Ruth Page; Had Long Dance Career
CHICAGO - Ruth Page, 92, a world-renowned choreographer who reigned as the grand dame of dance in Chicago, died yesterday.
She is the third major dance figure to have died in the past month, after English ballerina Margot Fonteyn and modern-dance pioneer Martha Graham.
Ms. Page, who choreographed more than 100 ballets, began her professional dance career at age 15.
The daughter of an Indianapolis doctor whose mother played piano as she danced to entertain family visitors, Ms. Page had a career that spanned several decades.
She had seen Anna Pavlova's company perform when she was 5. "After my mother took me to see Pavlova in Indianapolis, I never wanted to be anything but a dancer and a choreographer," Ms. Page recalled in 1977.
Ms. Page was a soloist for the Metropolitan Opera ballet corps in New York, where she had moved in 1914 with the encouragement of her mother to study dance.

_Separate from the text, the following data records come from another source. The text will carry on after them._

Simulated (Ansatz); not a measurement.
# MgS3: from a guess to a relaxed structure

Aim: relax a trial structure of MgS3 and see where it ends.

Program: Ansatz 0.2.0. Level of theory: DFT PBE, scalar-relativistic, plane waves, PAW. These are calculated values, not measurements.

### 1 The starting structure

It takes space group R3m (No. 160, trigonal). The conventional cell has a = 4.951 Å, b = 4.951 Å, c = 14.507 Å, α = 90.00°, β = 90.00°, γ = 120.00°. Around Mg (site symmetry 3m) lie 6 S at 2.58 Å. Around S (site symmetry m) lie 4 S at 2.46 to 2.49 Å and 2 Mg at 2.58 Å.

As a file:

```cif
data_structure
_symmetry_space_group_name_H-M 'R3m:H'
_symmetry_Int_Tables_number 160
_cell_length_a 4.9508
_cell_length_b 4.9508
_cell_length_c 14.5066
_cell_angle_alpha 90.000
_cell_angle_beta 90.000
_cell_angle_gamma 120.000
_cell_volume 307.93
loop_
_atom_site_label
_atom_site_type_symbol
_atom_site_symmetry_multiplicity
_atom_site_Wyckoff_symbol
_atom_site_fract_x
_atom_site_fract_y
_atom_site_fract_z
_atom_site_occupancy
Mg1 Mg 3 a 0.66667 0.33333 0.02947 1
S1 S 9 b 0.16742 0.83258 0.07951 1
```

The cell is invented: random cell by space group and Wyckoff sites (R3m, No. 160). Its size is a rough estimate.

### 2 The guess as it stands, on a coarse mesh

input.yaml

During a tour in Chicago, Ms. Page met a young lawyer, Thomas Fisher, who later became her husband. He died in 1969. She wrote two books, "Page by Page" and "Class."
In 1970, Ms. Page founded the Ruth Page School of Dance, which has about 300 students.
She is survived by her second husband, French-born costume and scenery designer Andre Delfau, whom she married in 1983.